Separation of Church and State III: Making a State Incognizant of Religion

September 10, 2009

In order to preserve the freedom of conscience I’ve discussed in my previous posts, we must more rigorously maintain a firm wall of separation between Church and State. I believe the logical first step would be to remove religious invocations from government language, property, and practice. For instance:

The Pledge of Allegiance. I’m skeptical that the Pledge of Allegiance serves any meaningful purpose. Given its statist nature and socialist origin, I am perpetually perplexed that so many conservatives make such a fetish of it. But if the Pledge is to continue to be a significant part of our civic tradition, the reference to God (which is not an original part of the Pledge, but a 1954 insertion as part of the Cold War ideological battle against the explicitly-atheist communist world) should be eliminated. The government has no role making any declaration about whom its citizens may or may not believe their nation is under.

Government Oaths. Government has no place declaring in whose name government oaths should be sworn. Whether oaths of office or in court, those swearing people in should not include “so help you/me God” in the recitation. Individuals swearing those oaths are certainly well within their rights of expression to add personal invocations to the higher power of their choice, should they so chose. But making that invocation part of the administration of the oath is an inappropriate institutionalization of religious belief on the part of the state.

Civic Prayer. Government sponsored events, from Presidential inaugurations and Congressional sessions down to city council meetings and public school activities, should not involve prayer as part of the event. Participants who believe in a higher power have every right—indeed, a duty— to implore that power for wisdom and guidance prior to such events, and in their hearts during the proceedings. But government itself should not be establishing a given standard for belief through prayer as part of government events.

The Ten Commandments. Ten Commandments monuments should likewise be removed from any public property. Private individuals or organizations should have the right to erect religious inscriptions such as the Ten Commandments on their own private property. But government should not be giving endorsement or favor to any particular religious beliefs, and so neither religious inscriptions nor religious codes have any place in courthouses, schools, or (despite the recent Supreme Court ruling allowing government to show religious preference) public parks.

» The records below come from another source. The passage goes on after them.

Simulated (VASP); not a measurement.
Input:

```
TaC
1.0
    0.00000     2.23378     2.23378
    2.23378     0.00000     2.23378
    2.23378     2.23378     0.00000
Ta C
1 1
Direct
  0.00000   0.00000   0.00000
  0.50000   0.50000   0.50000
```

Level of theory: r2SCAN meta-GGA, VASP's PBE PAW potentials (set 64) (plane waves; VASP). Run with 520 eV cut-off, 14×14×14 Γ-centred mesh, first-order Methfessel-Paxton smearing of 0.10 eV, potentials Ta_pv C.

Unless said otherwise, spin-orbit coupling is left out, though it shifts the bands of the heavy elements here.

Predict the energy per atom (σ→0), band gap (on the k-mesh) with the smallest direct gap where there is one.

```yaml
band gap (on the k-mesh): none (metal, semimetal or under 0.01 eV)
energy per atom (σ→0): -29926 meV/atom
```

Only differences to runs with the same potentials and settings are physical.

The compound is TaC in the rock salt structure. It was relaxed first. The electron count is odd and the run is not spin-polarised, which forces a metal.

Motto and Currency. Government shouldn’t be making decrees regarding what divinities we may or may not trust. Religious inscriptions have only been used on U.S. money for the last century and a half, and then only intermittently. The idea that we should invoke God on our money, a medium regarding which Christ showed little concern, seems a bit bizarre to me; I find it ironic at best, and profane at worst. The official government motto was only adopted about the same time as the inclusion of God in the Pledge, and for the same reasons; I see no reason that the original de facto motto “E Pluribus Unum,” wouldn’t serve better and more closely represent the attitude of the founders in establishing the nation.

Education. Government operated education should not be concerned with promoting any religious tradition, whether a given tradition is the majority or not. It should not involve prayers, or scripture study for religious education, or the promotion of religious doctrine under the guise of “intelligent design.”

A ban on religious invocation would not mean that there can be nothing related to religion in the government sphere. There is a distinction between religious invocation and religious cultural references. For example, in the Department of Justice building there is a statue representing Lady Justice, a Greco-Roman personification of justice. No one would suggest this is state support of Classical polytheism or a literal invocation to a goddess of justice. The sculpture is a cultural reference to a period of history which strongly resonates with our own. Such cultural references are perfectly within the scope of secular institutions: Moses and Solomon are included in a frieze in the South Courtroom of the Supreme Court, along with Hammurabi, Solon, Confucius, Augustus, Muhammad, Charlemagne, and others representing historical “lawgivers.” The library of the university I attended had inscribed above the foyer “With all thy getting, get understanding.” While this is a biblical passage, it is not an invocation of God, but rather a literary reference relevant to the purpose of a library. A number of cities in Massachusetts and in Utah have statues of historical religious leaders because those particular religious leaders played important roles in the history of those states. The Ten Commandments, on the other hand, have no practical relevance to U.S. history, government, or law (the Ten Commandments are hardly the foundation for U.S. law, as some Christian conservatives like to contend; the nation’s jurisprudence owes far more to the Anglo-Saxon folkmoots, Roman legal codification, and the law code of Hammurabi). Their only purpose on public property is to grant a special reverence to one particular religious tradition.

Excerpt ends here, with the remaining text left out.